The student news site of Marquette University

Marquette Wire

The student news site of Marquette University

Marquette Wire

UWM students see increased MPD presence

Photo by Alyce Peterson/ [email protected]

University of Wisconsin-Milwaukee students have seen an increased presence of the Milwaukee Police Department near the university and on Milwaukee’s east side in recent weeks. The situation is reportedly the result of tensions arising between intoxicated students and the permanent residents of the area.

The crackdown on student misconduct has led to 102 arrests in the UWM area in recent weeks, according to an Oct. 4 article in the UWM Post. Of those arrested, 72 have been UWM students.

” An “us vs. them” mentality has been created between students and residential neighbors,” said Tereza Pelicaric, student body president at UWM.

Milwaukee Police Chief Edward Flynn detailed the reasons for the increased presence in a Sept. 21 letter to Michael Laliberte, vice chancellor of student affairs at UWM.

In the letter, Flynn said MPD’s presence in the UWM area has had a positive impact.

“Unfortunately, the disorder and criminal damage that results from unruly students seems to be escalating. It appears our strict enforcement and new practice of taking violators into custody (are) the strategies that have the greatest impact on the disorder,” Flynn wrote in his letter.

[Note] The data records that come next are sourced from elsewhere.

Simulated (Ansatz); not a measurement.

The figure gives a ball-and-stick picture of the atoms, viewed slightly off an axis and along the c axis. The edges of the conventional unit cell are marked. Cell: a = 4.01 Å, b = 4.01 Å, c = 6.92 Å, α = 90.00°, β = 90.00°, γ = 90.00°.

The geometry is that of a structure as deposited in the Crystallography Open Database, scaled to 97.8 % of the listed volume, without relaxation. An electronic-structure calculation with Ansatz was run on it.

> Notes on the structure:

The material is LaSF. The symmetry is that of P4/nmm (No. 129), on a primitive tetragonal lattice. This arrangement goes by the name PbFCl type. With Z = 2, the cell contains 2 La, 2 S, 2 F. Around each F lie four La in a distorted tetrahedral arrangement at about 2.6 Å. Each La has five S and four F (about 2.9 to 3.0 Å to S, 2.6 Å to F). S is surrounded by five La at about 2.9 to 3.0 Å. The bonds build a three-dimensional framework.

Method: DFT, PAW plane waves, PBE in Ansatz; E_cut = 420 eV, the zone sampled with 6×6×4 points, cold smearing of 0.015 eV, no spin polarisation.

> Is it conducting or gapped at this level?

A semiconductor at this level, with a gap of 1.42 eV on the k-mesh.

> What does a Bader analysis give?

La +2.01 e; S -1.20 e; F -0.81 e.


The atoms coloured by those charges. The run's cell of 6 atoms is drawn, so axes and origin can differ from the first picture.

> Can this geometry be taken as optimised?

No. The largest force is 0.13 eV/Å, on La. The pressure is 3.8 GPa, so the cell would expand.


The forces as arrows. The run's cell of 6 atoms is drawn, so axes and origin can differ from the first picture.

Stephen Basting, captain of the MPD’s District One, which includes the UWM campus, is a UWM alum and said he did not think alcohol-related crime was a major problem before working in the area.

“I went to parties while I was in school, and I didn’t see what the big deal was,” he said. “Now I see that the drinking has reached epidemic levels.”

Basting said when he started focusing on the UWM area, he and other officers aimed to reach out to students to solve the issue.

“That didn’t work, so (we had to start giving them citations),” he said.

This year, the parties and drinking have gotten out of hand, according to Basting, who said he has video of drunken students trying to force their way into a neighbor’s home, thinking it was their own.

“In the big scheme of things, (the partying) is not a big deal, but imagine if you were a neighbor and you had to deal with students (damaging your property) every Thursday, Friday and Saturday night,” he said. “The neighbors are at their wits’ end.”

According to Perry Spott, a sophomore at UWM and a renter of an east side home, the crackdown was due to poor relations between students and other residents in the area.

“It’s creating tension and unrest (in the neighborhood),” he said.

Spott, whose house has been searched by MPD officers, said he thinks the officers do not have the students’ best interests in mind.

Forty three Wisconsin-certified Milwaukee police officers, four dispatchers and 35 security officers serve the university, according to the UWM police department’s website.

In the Sept. 21 letter, Flynn also wrote that he views UWM students in the area as “guests” because most “do not own property in Milwaukee and they do not directly contribute to tax base.” He continued, “As guests, (students) should be exhibiting proper conduct.”

Though he does not live in the UWM area, Flynn also rents an apartment in Milwaukee, the Milwaukee Journal Sentinel reported on Oct. 5. Spott said he took offense to Flynn’s words.

“I’m from Milwaukee, and so are a huge percentage of students who attend the university,” he said. “Even after that fact, our rent pays the mortgage for the house, and I pay for water, heat and electricity.”

Basting said he is glad students have started to talk about this issue.

“The changes have to come from the students,” he said. “I’m not going to pretend like I can ticket my way out of this.”

Pelicaric said support of the MPD is necessary.

Greater support from both parties — the students and neighbors — could only improve relations and ease the current tension,” she said.

Despite student backlash, Basting said MPD has neighborhood and university support.

“(Our presence) has generated awareness, and I look at that as a positive thing,” he said.  “All the police department is looking for is some level of respectable behavior in the neighborhood.”